Forks in the Road
From about the age of eight, I spent the vast majority of my time in the woods behind our house. I was a freak when it came to wilderness survival. I believe I read every book that Tom Brown Jr. ever wrote; about how to live in the wilderness, track animals, and forage food. I drank up the stories about his Apache teacher, Stalking Wolf.
Even at that early age, I strongly rejected the rules of society. That we must go to school, get jobs, and raise families. That everyone must be dictated to and accept a life of limited control. A synthetic world separate from the natural one. That man’s place is not in the woods but in the cities.I remember clearly one night, sitting around with my two older brothers. We were making plans to all live together, move away from modern society, and live in the woods. Screw money and conventional life. We didn’t want any part of it. We’d live off the land and take care of one another.

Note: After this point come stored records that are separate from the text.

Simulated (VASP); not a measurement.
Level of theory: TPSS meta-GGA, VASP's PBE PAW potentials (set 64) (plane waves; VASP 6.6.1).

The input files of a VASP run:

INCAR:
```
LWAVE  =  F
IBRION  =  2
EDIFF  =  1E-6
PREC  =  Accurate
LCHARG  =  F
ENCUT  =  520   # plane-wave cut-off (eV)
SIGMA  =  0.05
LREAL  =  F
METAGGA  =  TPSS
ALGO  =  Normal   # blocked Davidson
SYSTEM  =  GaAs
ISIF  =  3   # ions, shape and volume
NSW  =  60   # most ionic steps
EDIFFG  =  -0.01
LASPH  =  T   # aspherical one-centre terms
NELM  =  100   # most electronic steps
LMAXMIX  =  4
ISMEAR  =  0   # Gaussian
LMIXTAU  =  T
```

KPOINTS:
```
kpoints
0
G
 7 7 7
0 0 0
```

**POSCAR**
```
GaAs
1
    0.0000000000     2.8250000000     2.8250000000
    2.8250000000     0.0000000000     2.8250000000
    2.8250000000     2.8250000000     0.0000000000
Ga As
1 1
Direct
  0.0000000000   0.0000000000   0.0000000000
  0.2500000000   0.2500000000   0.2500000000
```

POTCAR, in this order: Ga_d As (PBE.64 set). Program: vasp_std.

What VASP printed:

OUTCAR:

My father had been casually listening to our discussion and felt compelled to break in with some of his own wisdom. I remember this discussion not because of the logic of his argument, but because of the sincerity of his voice. He told us that life doesn’t work the way we want it. That we can’t live without money. That people simply can’t do what we wanted to do anymore. I could tell from the way he talked that this was truly what he believed and that he had our best interest at heart in telling us these things.
I didn’t know it then, but I think that conversation was a major fork in the road of my life. It was the first time that I really considered that my ideas of living close to nature may be childish. That a subsistence culture in America was simply not possible.Although this fork in the road – to pursue a subsistence lifestyle or one of modern life – was revealed at an early age, I wouldn’t have to seriously confront it until age 20. I continued to pursue my personal education into nature skills as I got older, but I also honed my technical skills with computers and electronics. This continued all the way into my sophomore year of college.
It wasn’t until that time that I really looked around at the types of jobs that engineers have. Most engineers spend their work life in a cubical, crunching numbers for middle managers. This data is then passed up the chain of command where it is ultimately misinterpret and poor choices are made. I was afraid of my life becoming a running Dilbert comic strip or becoming the main character in Office Space.
This was the type of lifestyle I could look forward to after college. Was that really what I was working so hard for? Of course it wasn’t. I love electronics as a personal passion, a hobby. But the reality of making a living means living in a cube for my profession.
As a lethargy of inaction crept over me, my grades began to drop. I decided to take some time off school and do some soul searching. I worked on a cruise ship for six months, saved some money, and seriously contemplated how I wanted to spend my 20’s. I could embrace the lifestyle of an engineer – make good money, but probably be very unsatisfied with my life or…. What was the alternative? Living in the woods? That’s just crazy. At least, I knew everyone else would tell me that.
Finally, on New Years Eve of my 20th year, I committed to embracing a conventional life. To quote first Corinthians, “When I was a child, I talked like a child, I thought like a child, I reasoned like a child. When I became a man, I put childish ways behind me.” I would finish college, make as much money as I could, and retire as early as I could. If modern life is inescapable, best to get it over as quickly as possible; like pulling off a band-aid… only this would be a pain that would last for ten to twenty years. Still, if I could retire early, I could use the money to live a quiet retirement somewhere in the San Juan Islands.
Now, as I look back and wonder where my twenties have gone, I am embittered. I bought into an American dream, a dream that was not mine. I have squandered my twenties in the pursuit of money in order to scratch an itch that money can’t reach. If someone had just come to me at 20 and said, “Buy a boat. Take care of that boat and that boat will take care of you. It will give you a place to live, it will be a vehicle for travel and exploration, and a means to feed yourself on all the bounty of the sea”, I think I would have taken the advice. But no such voice of inspiration existed for me at the time. I had to discover it for myself.
The wisdom I had as a child was an insecure wisdom. I felt it in my heart, but did not have the words to identify it or the experience to justify it. Now though, I can feel confident in telling those ghosts of past authority that they are wrong. That I can and will live my life on my own terms. That the wisdom of my childhood is the wisdom of permaculture, of sustainability, of living close to the earth. I seek not to live better, but to live well.